When you buy a leveraged ETF, you would expect to get that profit if the index moves the right direction. Because of the compounding error of ETFs, you might not get the return you expected.
Inverse and Leveraged ETFs can be a great trading tool for profits. But ETFs and especially leveraged ETFs can return less of a profit than you expected or a loss you weren’t expecting.
The Basics of Leveraged and Inverse ETFs
An inverse ETF is an ETF that goes up when the underlying index goes down, it is like shorting the market or index without actually having to have a margin account to short.

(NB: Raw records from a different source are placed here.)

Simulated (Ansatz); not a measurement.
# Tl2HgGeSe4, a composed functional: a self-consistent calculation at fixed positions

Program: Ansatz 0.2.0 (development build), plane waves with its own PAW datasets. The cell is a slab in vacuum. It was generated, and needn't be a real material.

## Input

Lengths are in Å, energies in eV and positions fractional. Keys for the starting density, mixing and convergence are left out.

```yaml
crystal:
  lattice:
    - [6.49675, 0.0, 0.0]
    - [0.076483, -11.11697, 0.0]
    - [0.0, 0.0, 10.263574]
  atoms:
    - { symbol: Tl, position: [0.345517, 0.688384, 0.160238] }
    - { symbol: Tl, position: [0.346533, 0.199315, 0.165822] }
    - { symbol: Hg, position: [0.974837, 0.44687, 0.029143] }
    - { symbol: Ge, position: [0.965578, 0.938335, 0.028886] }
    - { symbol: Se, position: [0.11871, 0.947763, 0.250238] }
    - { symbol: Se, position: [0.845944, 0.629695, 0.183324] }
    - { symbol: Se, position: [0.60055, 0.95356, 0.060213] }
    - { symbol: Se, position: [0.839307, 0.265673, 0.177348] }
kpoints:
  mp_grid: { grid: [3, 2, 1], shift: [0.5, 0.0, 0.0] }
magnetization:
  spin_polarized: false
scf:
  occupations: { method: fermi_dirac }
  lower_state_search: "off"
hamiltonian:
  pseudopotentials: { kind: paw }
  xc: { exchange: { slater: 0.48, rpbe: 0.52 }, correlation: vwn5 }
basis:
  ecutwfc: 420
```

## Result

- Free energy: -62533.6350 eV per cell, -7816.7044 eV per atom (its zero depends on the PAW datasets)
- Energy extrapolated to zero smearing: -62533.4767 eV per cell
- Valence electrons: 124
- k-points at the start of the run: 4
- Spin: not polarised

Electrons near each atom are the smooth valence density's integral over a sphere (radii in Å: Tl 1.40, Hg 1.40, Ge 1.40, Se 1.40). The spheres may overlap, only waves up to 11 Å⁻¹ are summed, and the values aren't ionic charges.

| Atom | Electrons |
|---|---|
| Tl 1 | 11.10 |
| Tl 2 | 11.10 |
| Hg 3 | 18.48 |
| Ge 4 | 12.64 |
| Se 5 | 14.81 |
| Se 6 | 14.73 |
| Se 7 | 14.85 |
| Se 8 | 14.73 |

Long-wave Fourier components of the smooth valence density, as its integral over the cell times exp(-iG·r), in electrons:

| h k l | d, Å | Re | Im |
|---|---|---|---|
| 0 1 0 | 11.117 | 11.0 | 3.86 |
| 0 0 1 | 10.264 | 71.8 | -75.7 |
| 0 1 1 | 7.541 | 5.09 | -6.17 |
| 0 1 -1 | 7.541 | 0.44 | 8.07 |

There are the 1:1 ratio ETFs and inverse ETFs and there are the leveraged ETFs and leveraged inverse ETFs. These leveraged ETFs can be 2x (200%) or 3x (300%). This means that they are leveraged at 2:1 or 3: 1 ratios. They usually have 2x, 3x, double long, double short and ultra in their names.
When you read the disclaimer of a leveraged inverse ETF, it is clear and simple, yet not always fully understood. These leveraged inverse ETFs will state they seek daily results which corresponds to 2 or 3 times (200% or 300%) the inverse (opposite) of the daily performance of the underlying index. A long ETF will state the same without the word opposite or inverse.
The Compounding Error of ETFs and Leveraged ETFs
The key word in the disclaimer is the word daily and this is important. Not weekly, monthly or yearly, but daily. The reason this is so important is what is called the volatility drag or compounding error of ETFs.
If you owned an inverse ETF for a week and the stock market or underlying index went down every day, you would profit nicely. But the market usually has down days and up days and this is where the risks of the compounding error confuse the expected returns of ETFs and especially the leveraged ETFs.
Compounding is wonderful on the upside, but when you are losing money, compounding can be a problem.
Since the stock market and underlying indexes go up and down, you cannot be sure your inverse ETF will continue to compound in your favor. When the underlying index of an inverse ETF goes the opposite direction for more than one day, the compounding or volatility drag is what can give you a loss when you expected a gain or at least to break even.
Let’s look at an example of buying a 1:1 inverse ETF and a 2:1 inverse leveraged ETF. These two positions will gain when the underlying index goes down. You are in a way shorting the underlying index.
You invest $1,000 in a 1:1 inverse ETF and $1,000 in a 2x (-200%) inverse leveraged ETF for a total of $2,000.
Day 1: The underlying index goes down 5%. The 1:1 inverse ETF gains 5% and this gives you $1,050. The 2x inverse leveraged ETF gained 10% giving you $1,100 for this position.
Day 2: The underlying index goes up 5%. The 1:1 inverse ETF looses 5% and that trade is now at $997.50 since $1,050 – 5% = $997.50. The 2x inverse ETF looses 10% and this position looses you $110 since $1,100 – 10% is $110. Your position in the 2x inverse leveraged ETF is now at $990
After just two trading days with the underlying index breaking even, you would have actually lost money due to volatility drag or the compounding error of ETFs. You started with $2,000 and would have ended up with $1,987.50 and a loss of $12.50. Not a huge loss, but a loss when you might have believed you would break even. Take this trade out for weeks or months, and the volatility drag or compounding error could really add up.
This also affects long, 2x (double long) and 3x leveraged long ETFs the same way. The more leverage, the worse the compounding error can be.
The longer you hold the inverse ETF, the worse this compounding error can affect your returns as the market goes up and down. Obviously, the only way this would not affect you, would be if the market went your way every day you held the ETF or leveraged ETF. Not many of us get lucky like that in the market for long time frames.
We can see the compounding error in a real example that compares the S&P 500 over a three-month period to the ProShares UltraShort 2x S&P 500 inverse ETF. The S&P 500 lost 14% and the inverse ETF gained 12%, not the 2 times or 28% gain someone might have expected.
Conclusion of ETF and Leveraged ETF Compounding Error
Leveraged ETFs and inverse ETFs can be a great trading tool for a one day trade. What you need to understand is when you buy an ETF and especially a leveraged ETF; the expected returns are not what you might have expected if you hold them longer than a day because of the volatility drag or compounding error.